Previously, the party had escaped from the gladiatorial pens beneath the arena in the city of Huzuz. They met with some informants from a small resistance with ties throughout Zakhara, and agreed to complete some minor quests at the city’s Bazaar. Going somewhat incognito (half the party magically disguised, the other half obscuring themselves with clothing), they dropped off an item with a vendor, got some information on the Bazaar, and stopped in at a trinket stand.
The Dream Hut
Following the trinket stand, the party follows up on another recommendation from Choni, the birdlike creature and merchant of exotic goods they met last session. He mentioned a “Dream Hut” as being of interest.

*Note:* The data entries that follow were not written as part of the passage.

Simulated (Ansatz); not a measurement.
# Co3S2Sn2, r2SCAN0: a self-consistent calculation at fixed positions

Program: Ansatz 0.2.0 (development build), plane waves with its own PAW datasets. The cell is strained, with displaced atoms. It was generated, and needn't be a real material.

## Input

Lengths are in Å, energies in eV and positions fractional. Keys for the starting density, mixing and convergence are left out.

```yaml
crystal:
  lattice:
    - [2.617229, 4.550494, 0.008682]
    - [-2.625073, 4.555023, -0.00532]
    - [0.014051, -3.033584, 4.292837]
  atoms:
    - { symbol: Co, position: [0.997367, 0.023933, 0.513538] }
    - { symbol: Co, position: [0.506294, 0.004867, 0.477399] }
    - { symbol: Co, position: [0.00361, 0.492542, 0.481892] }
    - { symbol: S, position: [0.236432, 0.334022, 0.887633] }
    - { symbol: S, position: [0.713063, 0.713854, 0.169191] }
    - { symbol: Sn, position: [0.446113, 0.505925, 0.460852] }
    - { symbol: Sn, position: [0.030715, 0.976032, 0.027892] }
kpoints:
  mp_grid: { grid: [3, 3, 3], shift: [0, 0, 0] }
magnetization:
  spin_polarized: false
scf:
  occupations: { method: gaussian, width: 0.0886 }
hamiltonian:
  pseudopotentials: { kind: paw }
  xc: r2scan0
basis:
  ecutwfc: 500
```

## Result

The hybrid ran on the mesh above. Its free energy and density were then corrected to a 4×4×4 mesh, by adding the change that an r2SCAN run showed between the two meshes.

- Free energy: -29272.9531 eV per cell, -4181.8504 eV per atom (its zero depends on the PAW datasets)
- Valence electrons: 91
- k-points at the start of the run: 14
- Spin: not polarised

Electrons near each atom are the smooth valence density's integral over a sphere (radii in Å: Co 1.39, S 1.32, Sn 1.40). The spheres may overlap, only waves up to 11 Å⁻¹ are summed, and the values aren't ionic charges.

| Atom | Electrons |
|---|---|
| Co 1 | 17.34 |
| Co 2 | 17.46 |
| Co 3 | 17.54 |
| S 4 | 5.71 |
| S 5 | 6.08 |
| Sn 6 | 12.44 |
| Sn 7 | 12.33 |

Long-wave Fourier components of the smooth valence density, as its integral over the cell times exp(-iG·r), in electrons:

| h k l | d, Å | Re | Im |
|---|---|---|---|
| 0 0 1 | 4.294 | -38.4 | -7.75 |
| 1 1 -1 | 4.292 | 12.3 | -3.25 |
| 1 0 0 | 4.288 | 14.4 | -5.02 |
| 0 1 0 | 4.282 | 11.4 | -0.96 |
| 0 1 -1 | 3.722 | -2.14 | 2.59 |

Dalia (mom) wants to go straight to their other contact for information, but loses out to the group. Meeting a pleasant woman at the hut, which is far down a somewhat-obscure alley, Nezima (aunt) takes first crack at it (for a small fee)
The woman prepares an aromatic concoction with Dreambliss, a substance that heightens a person’s connection to the dream world. While under its effects, the world of dreams comes closer to the material world.
Nezima awakens at a pool with a city in the distance. In the pool are fish of every color, making it seem as though the water itself is made of flowing colors. One of the fish cries out “It is you who will save us.” In the distance, Nezima hears moaning and crying from two different sources in the city, and senses that both bring danger. She chooses to explore the crying instead of the moaning or staying away from either. Peering into a window from which the crying is coming, she sees a little girl.
The little girl sees Nezima and asks which god she is, stating that she talks to all kinds of gods, and that it would be weird if Nezima didn’t know which one she was. Eventually piecing something together, the girl has an epiphany, stating she knows what this is. “Can you find me?” the girl asks Nezima. The dream begins to fade, and Nezima takes in her surroundings to help her identify the city.
Atar is up next (Telchak, the younger sibling, apes his mother’s response of disdain for this dream-stuff). She awakens in an Elephant Graveyard in a forested jungle area. Below in a ravine, many hundreds of feet down, is the graveyard. A thought occurs to Atar that the ivory of the tusks could be very valuable, and buy her a lot of clothes (as a teen, this is an obsession of hers).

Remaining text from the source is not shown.